Within seconds of the restart, David James came flying off his line almost to the edge of the penalty area in a failed attempt to punch clear a long throw and when David Unsworth pumped the ball back into the box, Craig Short’s flick on was touched by Campbell to substitute Francis Jeffers who span and fired a first time shot into the top corner to give the Blues hope. Having coped with the visitors’ attacking threat relatively comfortably for much of the afternoon, suddenly there was panic stations every time the ball was launched into the box and when Steve Staunton failed to deal with another Unsworth ball into the heart of the Liverpool defence, Cadamarteri poked the ball beyond the onrushing James only for Steven Gerrard to appear from nowhere to hack the ball clear as it was about to roll over the line.
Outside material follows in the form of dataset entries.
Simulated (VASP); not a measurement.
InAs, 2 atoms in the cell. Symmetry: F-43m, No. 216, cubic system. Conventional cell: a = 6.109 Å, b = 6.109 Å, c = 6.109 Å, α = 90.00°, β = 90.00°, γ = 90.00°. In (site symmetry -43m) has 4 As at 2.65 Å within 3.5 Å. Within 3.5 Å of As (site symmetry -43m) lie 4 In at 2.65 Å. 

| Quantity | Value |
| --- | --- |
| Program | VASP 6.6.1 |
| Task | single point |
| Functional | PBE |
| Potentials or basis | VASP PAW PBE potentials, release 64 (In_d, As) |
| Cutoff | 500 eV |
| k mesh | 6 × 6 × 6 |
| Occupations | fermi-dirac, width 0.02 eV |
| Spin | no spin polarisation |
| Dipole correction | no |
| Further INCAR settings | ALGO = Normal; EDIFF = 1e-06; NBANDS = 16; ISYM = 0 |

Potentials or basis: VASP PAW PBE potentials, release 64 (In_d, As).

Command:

Remarkably the young Scouser would repeat the feat in the final minute when Gemmill played a long ball forward in search of Campbell who suddenly found himself with an open goal after David James again came recklessly charging out of goal, this time ten yards outside his penalty area, the mercurial Liverpool keeper - in the final weeks of his seven-year, 277-game Anfield career - managing to miss the ball altogether but clatter into covering defender Rigobert Song. The goal gaped but, with hearts in mouths all round the ground, the vigilant Gerrard belied his inexperience by immediately crunching into a desperate sliding tackle on the Everton striker before he could get his shot away only to see the ball run loose to Cadamateri on the right edge of the box who fired the ball towards the empty net only to hold his head in anguished disbelief as Gerrard, having jumped up and raced back to cover the line, diverted the ball to safety again before punching the air with both fists as if he’d just scored the winning goal.

The final whistle sounded soon afterwards to signal joyous celebrations and relief all round the ground aside from the away corner of the Anfield Road end as the Reds basked in their first victory over Blues in five long and at times painful years. As the dust settled however and the post-match formalities began, attention turned back to Fowler’s controversial actions after his first goal and manager Gérard Houllier initially leapt to his defence insisting naively his forward’s gesture was nothing to do with drugs but merely a joke celebration used by French club Metz and introduced to the Liverpool players by Rigobert Song who had played for them the season before.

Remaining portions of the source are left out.